Here are a couple of shots i took in a very dark club with my digital camera. The first one is just using the flash on automatic mode, while the second uses a very slow shutter speed to add background detail.
Actually, I’ve gotten pretty good no-flash indoor pictures with various P&S digicams. Generally, the lens needs to be fast, and higher ISO settings and image-stabilization help a lot. Lately I’ve been using a Panasonic Lumix digicam that goes up to ISO 800, but I got pretty good pictures with a Nikon Coolpix P2 which only went up to ISO 400.
ETA: I can’t recall seeing a P&S digicam lately that didn’t have a lens that was at least f/2.8. When the lenses are as small as those in digicams to begin with, it doesn’t seem like it’s that hard to make them fast (usually, the longer a camera lens gets, the slower it gets due to the limited amount of light that can get through the lens, the higher the f-stop number, the slower the lens)
But yeah, try turning off the flash on the camera, and holding it as steady as you can when you take the picture. Also see if the camera has a “High Sensitivity” or “Low Light” mode which will make this even easier for you. If you DO use the built-in flash, I’ve noticed that some cameras have a setting where the flash strobes for a longer period of time, giving time for the light to hit the back wall before the picture takes, while still lighting the subject properly. I think on the Panasonic I use, this is in a special mode called “Party”.
Perhaps my point of view simply reflects the age of my camera. My Minolta Dimage 7Hi is over three years old, and sensor technology has improved a lot in that time. While my camera’s ISO settings go up to 800, the noise is so great at 400 and 800 that it’s effectively useless at those settings.
I have taken a few good indoor pics without flash, but they were taken at ISO 200, and were carefully planned to make maximum use of window light. The Minolta GT lens on my camera is a 2.8, and is a great little lens, but when your maximum effective ISO is 200, you really don’t get much chance to work in low light conditions.
Point and shoot digital cameras compromise quite a bit on flash power and lens size for battery power and portability, respectively. Napier’s comments are spot on, but perhaps not very practical for a digital point and shoot in certain shooting situations.
Most cameras have a number of additional presets that may be more effective than the auto setting indoors under low light conditions. In my experience, it is extremely crucial to stabilize the camera on a tripod or table, etc. when shooting with these settings.
Right. For example, my Canon has a “night portrait” auto setting to take care of those situations: it adjusts the various speeds so that it gets enough light from the background while the flash “freezes” the foreground subject.
Having looked at the specs for your camera, it may also be down to the shooting mode you are using. Unless your camera can produce RAW images (which the SD900 doesn’t seem to) there is a certain amount of image processing that occurs internally in your camera when a shot is taken.
In the samples you’ve shown the darkening may be down to the camera trying hard to make sure the central subject is not overexposed. Unfortunately this is leaving the backgrounds underexposed.
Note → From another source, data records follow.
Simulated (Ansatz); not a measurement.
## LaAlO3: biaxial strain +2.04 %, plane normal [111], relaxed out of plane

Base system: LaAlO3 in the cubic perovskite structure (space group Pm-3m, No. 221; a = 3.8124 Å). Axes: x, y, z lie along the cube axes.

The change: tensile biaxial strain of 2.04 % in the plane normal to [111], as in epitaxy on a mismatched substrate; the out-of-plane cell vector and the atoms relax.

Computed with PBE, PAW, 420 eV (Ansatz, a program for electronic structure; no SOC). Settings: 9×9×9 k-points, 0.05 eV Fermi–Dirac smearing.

I also note that the SD900 uses a form of processing called “Face Detection AF/AE” apparently designed to automatically determine what is the subject of a portrait shot and adjust exposures correctly.
A few things to try:
If you have not done so already try making sure that you are set to “portrait” or “indoor” modes.
Try setting the ISO a little higher as suggested above.
Try not to have a large distance between your subject and whatever’s behind them as Napier and Dan Blather said.
Adjust the exposure compensation by a couple of ev levels. I can’t recall off the top of my head whether you need to increase or decrease it, but a little experimentation will soon tell you.
Finally try different types of light metering. Your camera is capable of “spot” which measures the light levels of whatever is central in your viewfinder, “center-wighted” which measures everything but gives bias towards the central subject and “evaluative” which takes the whole picture into consideration.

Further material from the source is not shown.